Exercise 3: Data modification

The DbContext can also be used to modify the database.

1. Write C# code that increases the price of all products in category "LEGO" by 10 percent!

2. Create a new category named Expensive toys and move all products here that cost more than 8000!

Solution

Console.WriteLine("***** Exercise three *****");
using (var db = new DataDrivenEntities())
{
    // 3.1
    Console.WriteLine("\t3.1:");
    var qProductsLego = from p in db.Product
                        where p.Category.Name == "LEGO"
                        select p;
    // alternative syntax
    // var qProductsLego = db.Product.Where(p => p.Category.Name == "LEGO");

    Console.WriteLine("\tBefore change:");
    foreach (var p in qProductsLego)
    {
        Console.WriteLine("\t\t\tName={0}\tStock={1}\tPrice={2}", p.Name, p.Stock, p.Price);
        p.Price = 1.1 * p.Price;
    }

    db.SaveChanges();

    qProductsLego = from p in db.Product
                    where p.Category.Name == "LEGO"
                    select p;
    Console.WriteLine("\tAfter change:");
    foreach (var p in qProductsLego)
        Console.WriteLine("\t\t\tName={0}\tStock={1}\tPrice={2}", p.Name, p.Stock, p.Price);

    // 3.2
    Console.WriteLine("\t3.2:");
    Category categoryExpensiveToys = (from c in db.Category
                                        where c.Name == "Expensive toys"
                                        select c).SingleOrDefault();
    // alternative syntax
    // var categoryExpensiveToys = db.Category.Where(c => c.Name == "Expensive Toys")
    //                                        .SingleOrDefault();

    if (categoryExpensiveToys == null)
    {
        categoryExpensiveToys = new Category { Name = "Expensive toys" };

        // The following line is not always necessary. If there is any product assigned to this
        // new category, when saving the changes, a new category record will automatically be
        // created. If we add this explicitly though, it better reflects our way of thinking,
        // and if there are no assigned products, the new category record is created regardless.
        db.Category.Add(categoryExpensiveToys);
    }

    var qProductExpensive = from p in db.Product
                            where p.Price > 8000
                            select p;

    foreach (var p in qProductExpensive)
        p.Category = categoryExpensiveToys;
    db.SaveChanges();

    qProductExpensive = from p in db.Product
                        where p.Category.Name == "Expensive toys"
                        select p;

    foreach (var t in qProductExpensive)
        Console.WriteLine("\t\tName={0}\tPrice={1}", t.Name, t.Price);
}

Exercise 4: Using stored procedures

Stored procedures can be mapped into the EDM model either as a method on the DbContext or an entity's operation.

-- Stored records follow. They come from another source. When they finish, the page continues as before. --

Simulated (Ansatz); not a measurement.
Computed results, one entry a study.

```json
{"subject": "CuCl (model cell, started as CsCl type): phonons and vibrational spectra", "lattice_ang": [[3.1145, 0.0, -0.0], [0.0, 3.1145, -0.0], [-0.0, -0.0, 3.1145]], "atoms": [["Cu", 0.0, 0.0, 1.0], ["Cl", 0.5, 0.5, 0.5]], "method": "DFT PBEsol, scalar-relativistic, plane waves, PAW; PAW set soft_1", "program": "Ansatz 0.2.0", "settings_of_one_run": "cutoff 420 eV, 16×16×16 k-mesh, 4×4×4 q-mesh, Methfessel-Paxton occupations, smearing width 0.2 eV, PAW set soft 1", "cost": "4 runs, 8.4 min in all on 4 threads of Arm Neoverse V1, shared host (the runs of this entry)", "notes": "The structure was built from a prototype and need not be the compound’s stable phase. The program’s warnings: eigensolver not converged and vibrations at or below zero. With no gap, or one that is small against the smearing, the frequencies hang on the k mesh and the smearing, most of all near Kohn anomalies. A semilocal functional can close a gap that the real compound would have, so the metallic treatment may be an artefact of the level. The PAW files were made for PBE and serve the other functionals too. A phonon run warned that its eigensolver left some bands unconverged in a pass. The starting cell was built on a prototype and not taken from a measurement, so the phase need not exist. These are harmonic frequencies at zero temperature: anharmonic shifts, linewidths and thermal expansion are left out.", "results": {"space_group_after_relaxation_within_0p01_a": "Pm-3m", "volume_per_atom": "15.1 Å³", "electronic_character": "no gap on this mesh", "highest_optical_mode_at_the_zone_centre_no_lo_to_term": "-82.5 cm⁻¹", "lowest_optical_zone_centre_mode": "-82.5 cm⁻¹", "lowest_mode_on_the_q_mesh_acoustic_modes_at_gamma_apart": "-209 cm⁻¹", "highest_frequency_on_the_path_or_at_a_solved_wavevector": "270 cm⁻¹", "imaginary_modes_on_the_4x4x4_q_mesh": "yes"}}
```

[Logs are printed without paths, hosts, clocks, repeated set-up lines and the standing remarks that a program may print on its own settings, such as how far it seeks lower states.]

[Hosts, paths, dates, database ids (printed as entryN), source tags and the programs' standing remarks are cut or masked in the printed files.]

Procedure mapping in the EDM

The mapping properties of the stored procedure (e.g., the return value) usually has to be manually altered using the Entity Data Model Browser: find the Function Import and open its properties.

1. Create a new stored procedure that can be used to register a new payment method. Map this stored procedure as the insert operation of the PaymentMethod entity!

   • Create the stored procedure using SQL Management Studio.

     CREATE PROCEDURE CreateNewPaymentMethod
     (
     @Method nvarchar(20),
     @Deadline int
     )
     AS
     insert into PaymentMethod
     values(@Method,@Deadline)
     select scope_identity() as NewId
     

   • Set this procedure as the PaymentMethod entity insert operation.

     • Add the stored procedure to the EDM. In the EDM Browser right-click to open the context menu and use "Update model from database" to Add the previously created procedure.
     • Save the model changes to generate the required C# code in the background.

     • Set this procedure on the PaymentMethod entity as the insert operation: select the PaymentMethod entity in the EDM and in the Mapping Details window change to the Map Entity to Functions tab, then chose the procedure for Insert operation. The return value shall be mapped to the ID property. Save the model.

       

   • Test the behavior: in C# code, create a new PaymentMethod entity and add it to the appropriate list of the DbContext using Add. Verify the creation of the new record in the database.

2. Create a stored procedure that lists all products that have been sold more than a specified amount of times. Call this method from C# code!

   • Create the stored procedure with the T-SQL command below.

     CREATE PROCEDURE dbo.PopularProducts (
     @MinAmount int = 10
     )
     AS
     SELECT Product.* FROM Product INNER JOIN
     (
     SELECT OrderItem.ProductID
     FROM OrderItem
     GROUP BY OrderItem.ProductID
     HAVING SUM(OrderItem.Amount) > @MinAmount
     ) a ON Product.ID = a.ProductID
     

   • Import the procedure into the EDM. Open the function properties (in the EDM Model Browser double click function) and set return value as type Product. Save the model changes.

     

   • Use the new method available on the DbContext class to call this method and print the returned product names to console!

Solution

Console.WriteLine("***** Exercise four *****");
using (var db = new DataDrivenEntities())
{
    // 4.3
    Console.WriteLine("\t4.3:");

    var pm = new PaymentMethod
    {
        Method = "Apple pay",
        Deadline = 99999
    };

    db.PaymentMethod.Add(pm);
    db.SaveChanges();

    // 4.6
    Console.WriteLine("\t4.6:");
    var qPopularProducts = db.PopularProducts(5);
    foreach (var p in qPopularProducts)
        Console.WriteLine("\t\tName={0}\tStock={1}\tPrice={2}", p.Name, p.Stock, p.Price);
}